News & Media
News and Media
Making mitigation policy work with development

Flooding in Chalco, Mexico, in February 2010 displaced thousands of people. / FLICKR-MagisRevista, by Enrique Carrasco S.J.
A new SEI report shows many climate-economics models, and the climate policies they guide, presume the poorest countries stay poor indefinitely; a more equitable and realistic approach is needed.
Economic development is essential to all countries, especially for those with large populations living in poverty, highly vulnerable to disasters and without access to clean water or energy. But as China’s economic explosion has shown, development can also bring much-higher greenhouse gas emissions.
For the world’s poorest countries, forgoing economic growth just to avoid more emissions is simply not an option. Yet as a new SEI report shows, most climate-economics models used to guide policy assume very little growth in the poorest countries – as if development were sure to fail.
Based on those projections, the models assume the poorest countries will use up a relatively small share of the global 21st century emissions budget, leaving more “emissions space” for the high- and middle-income countries and suggesting that mitigation efforts can be less ambitious.
A risky assumption
Even with little growth, the report finds, developed countries face a “policy gap” of thousands of gigatons of carbon dioxide equivalent (Gt CO2-e) – and with rapid growth in the poor countries, the gap could nearly double. A wiser approach, it suggests, is to support low-carbon development in poor countries and make deep emission reductions at home, ensuring both a safer climate and greater economic equity.
“Income inequality is of the utmost importance in understanding the diversity of climate impacts and emissions reductions costs around the world,” says Elizabeth A. Stanton, author of the report and senior economist at SEI-US. “By assuming that poor countries will stay poor these models give a free pass to richer countries to continue emitting more than their fair share. If, instead, incomes and emissions were expected to rise in low-income countries, richer countries would need much stronger climate policies.”
A multi-disciplinary collaboration
Stanton launched this project, dubbed “Development without Carbon”, after discussions with colleagues about the lack of climate-economics analyses focusing on low-carbon development and energy-poverty reduction. Along with her report, the project has produced a second report, by SEI-US researchers Marisa Escobar, Francisco Flores and Victoria Clark, that focuses on the viability of hydropower as a low-carbon energy source for Latin America and the Caribbean, given ongoing climatic changes.
Stanton notes that the chances of the world’s poorest countries growing as fast as China, or India, are slim – for the 45 lowest-income countries in her report, projected income growth is “much slower”. Still, she says, her goal is to draw attention to the “very pessimistic assumptions” in climate-economics models, which “don’t leave any room for the possibility that poverty might be eradicated.”
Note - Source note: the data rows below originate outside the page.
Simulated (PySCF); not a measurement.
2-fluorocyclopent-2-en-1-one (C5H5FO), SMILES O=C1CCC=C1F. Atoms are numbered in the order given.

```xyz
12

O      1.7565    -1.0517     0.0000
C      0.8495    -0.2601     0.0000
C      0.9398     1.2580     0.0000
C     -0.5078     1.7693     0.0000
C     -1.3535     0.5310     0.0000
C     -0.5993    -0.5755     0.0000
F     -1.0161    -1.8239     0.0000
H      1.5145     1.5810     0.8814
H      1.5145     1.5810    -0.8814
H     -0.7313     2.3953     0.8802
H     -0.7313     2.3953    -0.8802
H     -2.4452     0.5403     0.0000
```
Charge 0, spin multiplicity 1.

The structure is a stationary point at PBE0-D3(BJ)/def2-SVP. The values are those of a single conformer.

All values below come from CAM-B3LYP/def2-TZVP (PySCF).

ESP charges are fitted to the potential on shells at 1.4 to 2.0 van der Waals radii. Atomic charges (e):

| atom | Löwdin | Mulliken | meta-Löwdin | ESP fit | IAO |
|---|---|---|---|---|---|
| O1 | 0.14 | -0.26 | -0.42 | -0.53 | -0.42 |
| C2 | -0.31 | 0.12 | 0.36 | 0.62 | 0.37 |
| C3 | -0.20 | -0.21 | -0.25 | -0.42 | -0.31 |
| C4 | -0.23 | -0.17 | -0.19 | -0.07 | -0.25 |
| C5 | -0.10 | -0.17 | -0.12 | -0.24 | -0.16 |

Relevance to climate negotiations
The report could also prove helpful to policymakers as they seek to solve a key dilemma in United Nations climate negotiations, Stanton says: translating “common but differentiated responsibilities”, a basic tenet, into a real-life allocation of emission-reduction and climate finance obligations.
“By taking both development and emissions reductions seriously, this analysis takes an important step towards fixing that problem,” she says. “Policymakers should be very wary of the modeling results that they use and make sure that they understand and agree with the basic assumptions behind analyses that claim to estimate the pace of emissions reductions that leads to greatest well-being for all.”